By: Sheila Kun RN, BSN, MS, CPN, FCCP
The Salesians chose becoming “upright citizens” as part of our strenna for year 2020. I have been scratching my head to find stories that I can elicit the interests of my grandchildren and to illustrate the theme of the strenna. After many contemplated moments, I decided to search through my life experience and share with you my experience of the strenna. Normally I would have to dig up reference articles to prove my points; not this time. I think my own life experience will tell the stories.

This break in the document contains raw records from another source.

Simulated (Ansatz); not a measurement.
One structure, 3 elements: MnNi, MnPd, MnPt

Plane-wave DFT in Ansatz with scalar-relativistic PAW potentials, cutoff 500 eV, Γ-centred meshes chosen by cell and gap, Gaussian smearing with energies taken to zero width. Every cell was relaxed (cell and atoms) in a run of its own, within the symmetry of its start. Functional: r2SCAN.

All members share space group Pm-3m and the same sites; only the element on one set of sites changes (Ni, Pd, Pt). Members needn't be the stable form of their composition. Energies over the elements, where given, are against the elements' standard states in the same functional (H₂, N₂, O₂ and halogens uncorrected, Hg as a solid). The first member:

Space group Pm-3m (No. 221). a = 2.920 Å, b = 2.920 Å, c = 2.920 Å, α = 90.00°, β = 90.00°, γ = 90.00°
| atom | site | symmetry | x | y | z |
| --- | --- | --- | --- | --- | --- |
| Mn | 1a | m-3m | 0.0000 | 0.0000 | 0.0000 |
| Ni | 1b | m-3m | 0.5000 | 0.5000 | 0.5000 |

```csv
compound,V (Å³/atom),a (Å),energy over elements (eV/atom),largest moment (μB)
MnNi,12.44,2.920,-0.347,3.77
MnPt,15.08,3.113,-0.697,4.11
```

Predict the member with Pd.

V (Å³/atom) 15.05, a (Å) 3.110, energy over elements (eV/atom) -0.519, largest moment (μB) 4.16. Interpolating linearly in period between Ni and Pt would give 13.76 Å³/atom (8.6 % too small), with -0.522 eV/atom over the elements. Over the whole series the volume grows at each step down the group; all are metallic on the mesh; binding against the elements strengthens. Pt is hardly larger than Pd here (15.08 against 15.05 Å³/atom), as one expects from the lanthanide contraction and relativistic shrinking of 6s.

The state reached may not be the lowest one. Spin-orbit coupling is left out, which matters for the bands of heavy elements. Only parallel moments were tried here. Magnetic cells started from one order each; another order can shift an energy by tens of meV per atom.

If I were to pick a nation that illustrates the morally upright character as a nation, I would definitely vote for Japan – one of my favorite travel destinations. In 1978, my first visit to Tokyo was an eye opening of the kind, considerate people of Japan. A good example of this cultural awakening moment happened when I decided to take the bullet train from Tokyo to Kyoto. We were two hours arriving at the train station. There were plenty of restaurants and shopping in the surrounding area. So we thought it would be great to find a locker and get rid of the burden of luggage. To our amazement, there were no lockers at the train stations. I thought to myself: “Such a big metropolitan city, and there is no locker!” we proceeded to ask the locals where they stored their luggage before departure. The answer is: “Oh, we just leave our luggage along the railway entrance areas.” “Are you kidding me? Is this safe?” Absolutely! This incredible experience left me with such a deep appreciation for how safe the country was, how honest the citizens were. Truly this was my first lesson of the definition of morally upright citizens as a nation.
We have seen during their tsunami or earthquake disasters, this nation stood calm; they would line up for water without complaints. They dashed to help their neighbors in need. Mindful of the environment impact on health and maintenance of a clean country, they even go to the extremes of picking trash home. I almost want to say: “Only in Japan!” I went back in 2018 attending a conference in Chiba, a city south of Tokyo. The streets were still very clean. However, I did notice signs (in English), that for littering there will be a heavy fine. I asked the locals why these signs were posted; they said these were for the tourists!
Being a morally upright citizen knows no boundary. I also witnessed the same with my neighbor Lupe, a Hispanic elderly woman in her eighties. During one of my morning walks, I bumped into Lupe. I do not know her well; I only know she lives in the neighborhood. However, through her gentle kindness, I feel like I know her so much more. She walked the dog and let him “do his thing” on the neighbor’s lawn when he was ready. Instead of littering his neighbor’s lawn like most of the people would do, Lupe would catch the moment and tucked a pile of newspaper under his legs, skillfully protected the neighbor’s property from the poop. Lupe did come prepared. She has her gloves, sanitizing spreads and plastic bags to carry the poop home.
I often wonder if there is a correlation between being a morally upright citizen and longevity. I know the Japanese definitely prove this point. Their longevity is among the best record in the world. And my neighbor Lupe is in her eighties.
One would ask why we, as Coordinators of the Care Ministry, would write on the topic of “upright citizens” this week. We want to share our own stories especially during this time of confusion and chaos in the United States. We hope our stories help us focus on doing the right thing as a nation; to be kind, considerate, and caring for our neighbors. Together we would strive to be moral citizens and perhaps live a happy, long life?
Your homework from the Care Ministry this week: find your own story on becoming an upright citizen.